They introduce PHANES (Primordial Black Holes Accelerating the Assembly of Nascent Early Structures), an analytic framework that follows the co‑evolution of dark‑matter halos, gas, stars, and central black holes from the epoch of matter‑radiation equality (z ≈ 3400) to z ≈ 5. The key ingredient is the “seed effect”: each PBH linearly accretes dark matter, building a halo whose mass scales as M_halo = (z_eq/z) M_PBH. By z ≈ 34 the halo mass exceeds the PBH mass by two orders of magnitude, after which halo growth proceeds via smooth accretion from the intergalactic medium, modeled with the average accretion rate from high‑resolution N‑body simulations (Trac et al. 2015).

Gas can only be retained once a halo reaches a baryonic overdensity of δ = 200; the authors compute the minimum halo mass for this condition using the static gas model of Barkana & Loeb (2001). Within such halos, gas cools, forms stars (Salpeter IMF, 0.1–100 M⊙), and feeds the central black hole. Stellar feedback (SN II) couples 1 % of its energy to the gas (f_w,sf = 10⁻²), while black‑hole feedback couples 0.1 % (f_w,BH = 10⁻³).

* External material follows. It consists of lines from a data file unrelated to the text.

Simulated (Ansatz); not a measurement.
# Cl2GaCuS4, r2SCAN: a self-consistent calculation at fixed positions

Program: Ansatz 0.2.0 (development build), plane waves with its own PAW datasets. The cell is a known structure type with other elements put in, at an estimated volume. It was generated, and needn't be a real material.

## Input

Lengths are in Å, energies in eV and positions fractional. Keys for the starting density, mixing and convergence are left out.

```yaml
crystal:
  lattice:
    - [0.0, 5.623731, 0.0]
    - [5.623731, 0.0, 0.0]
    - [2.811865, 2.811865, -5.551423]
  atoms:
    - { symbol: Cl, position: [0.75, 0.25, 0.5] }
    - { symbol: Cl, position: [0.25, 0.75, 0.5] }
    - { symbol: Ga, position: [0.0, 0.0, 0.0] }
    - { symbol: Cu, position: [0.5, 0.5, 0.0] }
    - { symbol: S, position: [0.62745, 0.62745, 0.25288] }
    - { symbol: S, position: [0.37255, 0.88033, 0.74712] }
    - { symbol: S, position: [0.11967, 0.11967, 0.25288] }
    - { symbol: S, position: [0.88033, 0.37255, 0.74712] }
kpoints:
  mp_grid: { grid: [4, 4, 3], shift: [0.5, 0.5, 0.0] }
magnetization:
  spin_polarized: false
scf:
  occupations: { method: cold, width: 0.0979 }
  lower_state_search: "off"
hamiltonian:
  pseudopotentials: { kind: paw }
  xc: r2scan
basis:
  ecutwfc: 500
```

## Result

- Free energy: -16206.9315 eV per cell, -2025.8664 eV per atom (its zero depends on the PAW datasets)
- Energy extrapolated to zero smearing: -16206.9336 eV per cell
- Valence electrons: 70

Black‑hole growth is parameterised by an Eddington fraction f_Edd and a spin‑dependent radiative efficiency ε. Three spin states are explored: non‑spinning (s = 0, ε = 0.057, f_Edd = 0.25), retrograde (s = ‑1, ε = 0.037, f_Edd = 1.0) and prograde (s = +1, ε = 0.42, f_Edd = 1.0). The PBH mass spectrum is taken as a power law d n/d m = κ m⁻ᵅ with slopes α = 2 and 3, spanning 10⁰·⁵–10⁶ M⊙. The normalisation κ is calibrated to the observed number density of two z ≈ 10 black‑hole candidates (UHZ1 and GHZ9) and an assumed seed mass of 10³·⁶⁵ M⊙, yielding κ ≈ 10⁷·¹⁵ (α = 2) or 4.8 × 10⁵ (α = 3).

The model produces several robust predictions:

1. Black‑hole mass function – At z ≈ 5 the distribution spans 10¹·²⁵–10¹¹·²⁵ M⊙; at z ≈ 15 it extends from 10⁰·⁷⁵ to 10⁷·²⁵ M⊙, comfortably encompassing the JWST detections.

2. Extreme M_BH/M* – For a typical stellar mass of 10⁹ M⊙, the average ratio is ≈ 0.4 for s = 0 and ≈ 1.6 for s = ‑1 at z = 5, well above the observed 0.1–1 range and providing a clear “smoking‑gun” signature of PBH seeding.

3. Eddington fractions – The model yields a broad range f_Edd ≈ 0.01–1, with retrograde spins achieving near‑Eddington accretion, explaining the rapid growth required for the most massive early quasars.

4. Metallicity – Because gas is accreted before substantial star formation, the majority of PBH‑seeded systems remain extremely metal‑poor (Z ≤ 10⁻² Z⊙), matching the low‑metallicity AGN reported by JWST.

5. Cosmological consistency – The required PBH‑to‑dark‑matter fraction is ≤ 10⁻⁹, safely below constraints from CMB anisotropies, microlensing, and gravitational‑wave background.

6. Stellar mass function – The predicted stellar mass function lies four orders of magnitude below the observed high‑z galaxy counts, indicating that PBHs do not dominate the bulk of early galaxy formation; instead, they act as rare, high‑impact seeds that produce the outlier black‑hole‑rich systems seen by JWST.

The authors discuss the implications of spin dependence, noting that retrograde (s = ‑1) scenarios produce the highest M_BH/M* and Eddington ratios, making future measurements of black‑hole spin a decisive test. They also acknowledge uncertainties: the PBH mass‑function normalisation is based on only two objects, the gas‑accretion model is static and neglects non‑linear shocks, and merger‑driven growth is not explicitly treated.

In summary, the paper presents a self‑consistent analytic framework in which a minute population of primordial black holes can seed the formation of ultra‑massive black holes and high‑ratio black‑hole‑to‑stellar‑mass systems within the first billion years, while remaining compatible with all existing cosmological and astrophysical bounds. The predictions—especially the extreme M_BH/M* ratios, low metallicities, and spin‑dependent accretion signatures—offer clear observational targets for JWST, the upcoming ELT, and next‑generation X‑ray missions, opening a promising avenue to probe the possible primordial origin of the earliest supermassive black holes.